I should probably be trying to keep up with all of the new horror movies that have been released this year but I can’t seem to stop returning to my familiar haunting grounds, the eighties. Real world chaos has got me yearning for comfort horror and it’s well recorded that I have a soft spot for slow burn, storm strewn, mansion set, hand wringing horror that preferably features a spinster of sorts and ideally was made in the greatest decade known to man (think THE NESTING, THE HEARSE, THE UNSEEN, SILENT SCREAM, et al.) Don Gronquist’s UNHINGED is just such a film and although it’s widely remembered as an especially non-gory and uneventful video nasty, I personally see it as a go-to easy fix for anything that might ail me. The acting ranks from monotone to cringey, the writing is bizarrely repetitive and needlessly mannered, there are long stretches where characters basically do nothing and yet, I can’t help yearning to bask in its creepy, quiet weirdness from time to time.

Three young, pretty gal pals (Laurel Munson, Sara Ansley, Barbara Lusch) embark on a car trip to a music festival, their journey amplified by bright fall leaves and an ambitious (especially for a 100k film) aerial view that apes THE SHINING. After the car radio alerts them to a recent spat of missing girls, their vehicle inconveniently crashes into a ditch and all goes black (which happens a lot in this movie). The trio finds themselves in a giant spooky mansion having been saved by a likable enough handyman named Norman Barnes (John Morrison) and an uptight shut-in named Marion Penrose (Janet Penner). The PSYCHO references don’t end with those names, Marion’s mother (Virginia Settle) is a paranoid bellowing crone, fixated on sex, who belts out commands and accusations at regular intervals. As accommodating as the Penrose family initially seems, the girls slowly learn that they might be prisoners more than guests as they are stalked by a mysterious mouth-breather and their numbers quickly dwindle.

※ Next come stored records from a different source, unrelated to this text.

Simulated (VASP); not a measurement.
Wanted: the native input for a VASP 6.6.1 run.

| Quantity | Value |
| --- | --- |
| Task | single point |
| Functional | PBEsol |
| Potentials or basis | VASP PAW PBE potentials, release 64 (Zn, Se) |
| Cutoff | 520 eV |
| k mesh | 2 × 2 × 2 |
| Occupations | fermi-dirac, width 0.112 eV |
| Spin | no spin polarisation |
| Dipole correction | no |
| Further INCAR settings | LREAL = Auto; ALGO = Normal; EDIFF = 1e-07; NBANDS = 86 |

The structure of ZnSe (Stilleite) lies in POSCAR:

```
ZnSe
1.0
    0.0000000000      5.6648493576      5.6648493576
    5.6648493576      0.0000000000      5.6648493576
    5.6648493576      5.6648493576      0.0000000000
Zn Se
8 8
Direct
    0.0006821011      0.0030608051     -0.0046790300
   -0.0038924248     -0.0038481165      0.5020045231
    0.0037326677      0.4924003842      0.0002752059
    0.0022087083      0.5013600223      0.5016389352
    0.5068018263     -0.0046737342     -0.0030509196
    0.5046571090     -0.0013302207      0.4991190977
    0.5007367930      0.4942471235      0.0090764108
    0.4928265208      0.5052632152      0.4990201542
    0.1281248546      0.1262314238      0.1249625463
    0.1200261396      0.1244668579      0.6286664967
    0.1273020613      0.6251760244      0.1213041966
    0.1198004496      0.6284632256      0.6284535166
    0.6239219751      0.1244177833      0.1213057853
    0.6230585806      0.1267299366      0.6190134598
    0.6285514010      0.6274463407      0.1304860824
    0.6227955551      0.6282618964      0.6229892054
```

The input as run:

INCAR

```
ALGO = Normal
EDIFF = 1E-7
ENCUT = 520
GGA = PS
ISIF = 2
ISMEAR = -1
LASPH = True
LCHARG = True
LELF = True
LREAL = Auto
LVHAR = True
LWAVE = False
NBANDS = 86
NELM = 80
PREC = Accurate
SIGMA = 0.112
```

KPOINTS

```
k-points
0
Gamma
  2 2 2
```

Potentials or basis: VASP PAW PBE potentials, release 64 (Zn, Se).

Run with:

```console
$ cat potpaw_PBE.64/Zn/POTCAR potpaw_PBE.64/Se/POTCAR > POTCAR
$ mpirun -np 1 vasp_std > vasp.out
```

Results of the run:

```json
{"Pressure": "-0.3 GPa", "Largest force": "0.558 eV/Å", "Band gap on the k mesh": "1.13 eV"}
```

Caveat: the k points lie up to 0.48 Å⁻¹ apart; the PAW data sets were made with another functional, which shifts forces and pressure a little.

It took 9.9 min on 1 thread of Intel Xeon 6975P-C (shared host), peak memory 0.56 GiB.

With all its faults, UNHINGED has tons of character and there’s something about its classic rainy, travelers trapped in an old dark house vibe that I find irresistible. Gorehounds may be let down by the lack of blood but the few killings that do occur are notably vicious and there’s a jar full of eyeballs thrown in as a consolation prize. UNHINGED does indeed take its sweet old time swinging into action but viewers who stick with it throughout its slender eighty minute runtime will be rewarded with a (at least for me) jaw-dropping twist ending that fits all the puzzle pieces together tightly (and perhaps problematically by modern standards). It’s a memorable denouement that cleverly underlines the films assertion that repression is a ticking time bomb. I’d guess the biggest culprit of the film’s less than stellar reputation is the questionable local acting talent who are forced to speak globs of stilted dialogue that often goes in circles but I’m of the thinking it adds to the flick’s charming peculiarity.
UNHINGED may not be the murder by scythe slaughter-fest its poster art implies but its eccentric odd ball nature, objectively creepy atmosphere and beguiling synth score will always keep me coming back to the Penrose estate (Oregon's Pittock Mansion, an operating museum at the time of filming) for more.